This morning I received a comment to my blog entry about my visit to Mother Meera in March this year. The comment prompted me to resume this blog which I have neglected for some time. I am still amazed at the statistics for the number of people who return to read past blog entries. Strange as it may seem given all the insights and experiences that I have on a regular basis I experience huge resistance to sitting down and writing. Once I am here it flows and I enjoy it. When I received the comment I re-read what I had written about this visit and I want to use this blog entry to distinguish between Mother Meera's Darshan which is done in silence and silence as an entry point into the state of being. Silence is a powerful transition space that takes the consciousness from the state of doing to the state of being. However to get to this point of entry with silence requires the quietening of the mind's internal and incessant chatter and its continuous forming thoughts. The mind will never voluntarily allow silence to take it to this point so extreme measures are called for. This is the purpose of long silent meditation retreats. The long days and nights of silence bring the mind to breaking point, then it quietens.

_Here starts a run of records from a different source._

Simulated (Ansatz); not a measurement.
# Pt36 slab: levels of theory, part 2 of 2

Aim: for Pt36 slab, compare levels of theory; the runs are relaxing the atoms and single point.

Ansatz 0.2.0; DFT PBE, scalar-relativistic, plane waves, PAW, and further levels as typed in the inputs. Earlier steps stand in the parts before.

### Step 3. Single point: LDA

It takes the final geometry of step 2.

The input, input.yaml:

This is how it happened to me. In 1996 I was on a silent 10 day meditation retreat in India. For the first 3 days the mind was busy observing, commenting, selecting those people it would speak to when the silence was broken. Then on day 4 I started to feel incredibly restless. I had thoughts like 'what are you doing here', 'it's a complete waste of time'. I persevered with this but by the time day 7 came I thought that I was losing my mind. I kept fighting and resisting everything. In the end on day 8 I decided that I would leave the retreat because I had more travelling to do alone in India and I wanted to make sure that I would be able to do this safely. In that instance when I gave up fighting with my mind I experienced this deep sense of peace and calm. Surprised I didn't know what it was but decided to go to bed and see how I felt in the morning. The morning came and the sense of peace and calm remained. I decided then to stay for the remainder of the retreat. My abiding memory of that time was of a mind that was relatively free of thoughts at least compared to the intensity and frequency of the thoughts that had been in the mind before this shift. I saw the direct relationship between number of thoughts and experience of bliss. Less mind activity equals more serenity.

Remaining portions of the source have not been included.